And the one who would play the role of Prime Minister pro-tempore (until new elections, which would be as disquieting and badly-timed as ever), we would be looking for a “colleague,” or rather an “avatar” of him, as we have called this unique figure of “subordinate prime minister” immediately after that famous Christmas press conference. Would it be another civil servant drawn from the current government team, or, even better, from the pool of high-ranking pensioners (of which it seems that the State Council has a “reserve”)?
Those most fond of the old idea of democracy have not given up hope that it will be a man (or woman) with a political background who will lead the government. But at a time when it has become a point of merit to not have a history in any of the parties (the big newspapers—again them—are praising the fact that we don’t know who Draghi is voting for, the only case in the West of a “political interloper” as premier), the prevailing message is the indifferent and fascist-sounding one that it is better to get to work and not talk about politics: one should not bother those in charge. But bother whom, exactly? The answer is, the European economic and financial structures (“the markets”), the same ones that catapulted Draghi to Palazzo Chigi to scuttle a center-left government that was hated by Confindustria and which, on top of that, had the audacity to want to spend the avalanche of billions of the NRP.

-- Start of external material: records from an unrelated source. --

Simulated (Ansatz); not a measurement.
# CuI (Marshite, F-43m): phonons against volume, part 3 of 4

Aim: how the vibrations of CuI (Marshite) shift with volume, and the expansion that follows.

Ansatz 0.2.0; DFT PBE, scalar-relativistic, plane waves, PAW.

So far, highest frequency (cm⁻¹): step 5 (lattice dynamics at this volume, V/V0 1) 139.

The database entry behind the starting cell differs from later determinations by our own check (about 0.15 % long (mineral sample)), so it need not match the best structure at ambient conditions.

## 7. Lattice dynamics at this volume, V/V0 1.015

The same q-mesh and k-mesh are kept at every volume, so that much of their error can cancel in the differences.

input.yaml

Completing the metamorphosis of a democracy into technocracy—or, as Professor Luciano Canfora calls it, into a “democracy of the rich”—in less than a year is not an easy task. The double somersault to the presidency from the government requires uncommon agility. First of all, one would have to untangle an institutional impasse (the current Prime Minister essentially appointing his successor) which has never been encountered before. However, nothing happens by chance, and without repeating the well-worn criticisms of the crisis of politics, we can say that the time seems to be more than ripe for a “revolution from above.” And then, aren’t we the country where half of the electorate doesn’t vote anymore?